The Skeena Valley Golf Course is looking a little greener — and no, it’s not the grass.
With a vision to promote renewable and green energy in the Terrace area, Step3Project installed 37 new high-efficiency LED panels to replace 102 old fluorescent lightbulbs in the clubhouse on Sept. 1.
Step3Project sells branded apparel to help fund their projects. Their aim is to crowdfunded renewable energy infrastructure for places that are inaccessible to a normal power grid or rely on fuel-powered generators.
“We’re looking to get the word out and show people that it is possible to make a difference even on a smaller scale,” Step3Project founder Tristian Walker says. “The idea with the project was to save them money on their electricity bill, but also to make them a more green building.”

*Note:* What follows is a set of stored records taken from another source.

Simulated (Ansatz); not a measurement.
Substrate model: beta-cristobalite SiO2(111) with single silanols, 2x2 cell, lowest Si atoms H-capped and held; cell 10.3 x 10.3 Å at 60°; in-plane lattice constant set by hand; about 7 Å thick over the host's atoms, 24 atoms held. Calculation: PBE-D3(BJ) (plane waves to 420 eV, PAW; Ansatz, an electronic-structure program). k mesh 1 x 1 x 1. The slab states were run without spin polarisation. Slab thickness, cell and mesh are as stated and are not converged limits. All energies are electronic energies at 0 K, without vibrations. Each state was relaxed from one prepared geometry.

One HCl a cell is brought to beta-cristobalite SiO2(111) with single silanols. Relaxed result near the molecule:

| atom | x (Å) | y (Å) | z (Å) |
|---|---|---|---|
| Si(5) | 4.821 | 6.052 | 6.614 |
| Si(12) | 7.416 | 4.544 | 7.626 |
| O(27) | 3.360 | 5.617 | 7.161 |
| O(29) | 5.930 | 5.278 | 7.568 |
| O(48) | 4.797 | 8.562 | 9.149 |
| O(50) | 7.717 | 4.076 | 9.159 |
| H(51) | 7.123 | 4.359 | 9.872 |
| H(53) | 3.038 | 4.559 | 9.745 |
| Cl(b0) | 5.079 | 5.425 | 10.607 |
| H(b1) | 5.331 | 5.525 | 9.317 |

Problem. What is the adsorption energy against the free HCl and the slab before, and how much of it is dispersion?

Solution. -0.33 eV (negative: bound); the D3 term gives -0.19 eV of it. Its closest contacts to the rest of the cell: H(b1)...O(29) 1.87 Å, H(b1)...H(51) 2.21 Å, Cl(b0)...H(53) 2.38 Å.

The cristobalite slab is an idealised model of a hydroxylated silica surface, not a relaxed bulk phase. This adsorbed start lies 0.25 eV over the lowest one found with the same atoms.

Walker says this is their biggest project yet and by switching the lights at the Skeena Valley Golf Course, it will save them 2,000 watts per month which lowers their electricity cost by $1.50 per day or $40 monthly. Those savings from the now energy-efficient building will then go back to the co-op members.
“Anything I can do to help them, the money that they save is going to go right back into the community and benefit Terrace,” he says.
Altogether, there were 310 branded items sold in the golf club’s shop, Step3Project’s website, at All Star Shoes and the Terrace visitor’s centre throughout the year and with help from Graydon Electric, they managed to raise enough funds to install the LED panels.
“It’s also a representation of how people can make a difference just through their small donations or how they can do little things to make a difference, for our world to be more green.”
Last year, his company completed their first project where they funded, designed and installed renewable energy for the Larsen Ridge Backcountry Ski Cabin southwest of Terrace, owned by the Mount Remo Backcountry Society. That project took 67 T-shirts to fund the solar panels for the cabin.
Growing up in the Terrace area and starting Step3Project up on his own in 2018, Walker says he wants people here to realize that becoming more green is possible and doesn’t have to be a difficult change.
“I think that a lot of people don’t think it’s feasible or it’s too expensive, so I think by bringing this project in gives people an avenue to kind of see how they can do it, “he says. “It shows people that it is possible, as opposed to just being an article they see on the internet.”
Although he will be attending Carleton University in Ottawa this year to pursue a master’s degree, he says he plans to return to the Northwest to continue working on more energy-efficient projects to benefit the area.